6 apps for the deaf and hearing-impaired


Having a hearing impediment shouldn’t stop you from getting the most out of your technology. The rise of smartphones and tablets means deaf and hard-of-hearing now have a great range of tools to choose from to make their lives easier.

Here are 6 apps that are currently available through the iTunes App store.

1. LouderTV

Want to watch TV but keep getting told to turn down the volume by your loved ones? This app allows you to use your iPhone as a hearing aid/ personal amplifier. Plug in your headphones to your device and place it with the microphone closest to the TV. It also allows you to adjust the volume and settings whilst your programme is playing. $13.99 from the App store

2. ASL Dictionary

Translate English into American Sign Language with this app that comes with over 5200 signed words at your fingertips. Watch videos of professional sign language instructors to see how it’s done. The ASL Dictionary includes signage for numbers, common English phrases, symbols, time, dates, and more. $4.19 from the App store.

3. ASL Baby Sign

Parents of hearing impaired children find themselves learning at the same time as they are trying to teach sign language. This app is designed to make it easy for both parties. It comes with 170 ASL videos, and is customisable, allowing you to add your own pictures, videos, voice, and text, making it easier to introduce your child to items in your household. $2.59 from the App store.

4. Polygraf

This app allows you to read typed text in real-time. Follow on your smartphone or tablet while your friend/teacher/colleague types on their notebook. Also, the app allows for more than one person to connect, meaning groups of people with a hearing impediment can follow along easily, which is perfect for a classroom environment. Free through the App store.
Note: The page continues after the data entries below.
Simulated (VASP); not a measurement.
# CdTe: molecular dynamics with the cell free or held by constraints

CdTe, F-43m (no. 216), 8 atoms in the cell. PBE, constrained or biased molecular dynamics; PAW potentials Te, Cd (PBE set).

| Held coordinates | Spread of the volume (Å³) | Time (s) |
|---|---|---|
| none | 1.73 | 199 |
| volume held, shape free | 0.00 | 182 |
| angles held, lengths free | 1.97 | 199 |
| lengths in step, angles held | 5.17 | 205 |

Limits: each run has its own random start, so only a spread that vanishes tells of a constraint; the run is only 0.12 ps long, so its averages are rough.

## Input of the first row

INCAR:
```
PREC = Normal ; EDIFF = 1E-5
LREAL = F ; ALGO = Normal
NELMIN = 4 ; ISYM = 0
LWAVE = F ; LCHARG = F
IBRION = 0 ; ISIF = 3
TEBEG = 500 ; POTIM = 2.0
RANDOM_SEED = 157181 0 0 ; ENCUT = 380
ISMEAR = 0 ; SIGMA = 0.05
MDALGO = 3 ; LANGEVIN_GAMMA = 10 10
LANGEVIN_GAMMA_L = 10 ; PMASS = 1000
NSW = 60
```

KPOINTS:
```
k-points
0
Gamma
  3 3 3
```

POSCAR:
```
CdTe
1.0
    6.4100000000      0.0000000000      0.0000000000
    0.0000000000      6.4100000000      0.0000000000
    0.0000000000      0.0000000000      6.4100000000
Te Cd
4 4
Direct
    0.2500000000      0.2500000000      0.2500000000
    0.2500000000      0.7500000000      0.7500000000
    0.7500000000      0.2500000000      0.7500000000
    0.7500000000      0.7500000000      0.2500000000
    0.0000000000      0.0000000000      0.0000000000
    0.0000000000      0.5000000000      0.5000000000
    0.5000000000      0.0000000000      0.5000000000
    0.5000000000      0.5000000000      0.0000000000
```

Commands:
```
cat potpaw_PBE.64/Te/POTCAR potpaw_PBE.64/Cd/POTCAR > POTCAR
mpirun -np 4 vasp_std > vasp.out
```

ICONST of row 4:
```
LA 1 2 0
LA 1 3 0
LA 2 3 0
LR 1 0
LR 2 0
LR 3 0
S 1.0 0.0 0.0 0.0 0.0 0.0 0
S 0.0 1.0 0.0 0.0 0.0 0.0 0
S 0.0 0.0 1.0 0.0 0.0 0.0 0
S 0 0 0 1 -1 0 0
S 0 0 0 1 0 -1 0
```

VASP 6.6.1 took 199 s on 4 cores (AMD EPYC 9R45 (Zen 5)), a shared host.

5. Subtitles by Structure6

Most movies come with subtitle capabilities, but in case you come across one that doesn’t, this app allows you to access a library of movie subtitles in 20 languages. $1.29 from app store.

6. IDA

This app allows deaf people to verbally communicate with others. Pressing one of the command buttons plays an audio file, e.g. “How are you?” IDA comes with diction capability, allowing the recordings of conversations, and their conversion to text, on-screen. Free through the app store, but this app has no ratings. Diction apps are notorious for being unreliable at times, so test it out before you take it on the town.

(These apps were live at the time this blog post was written).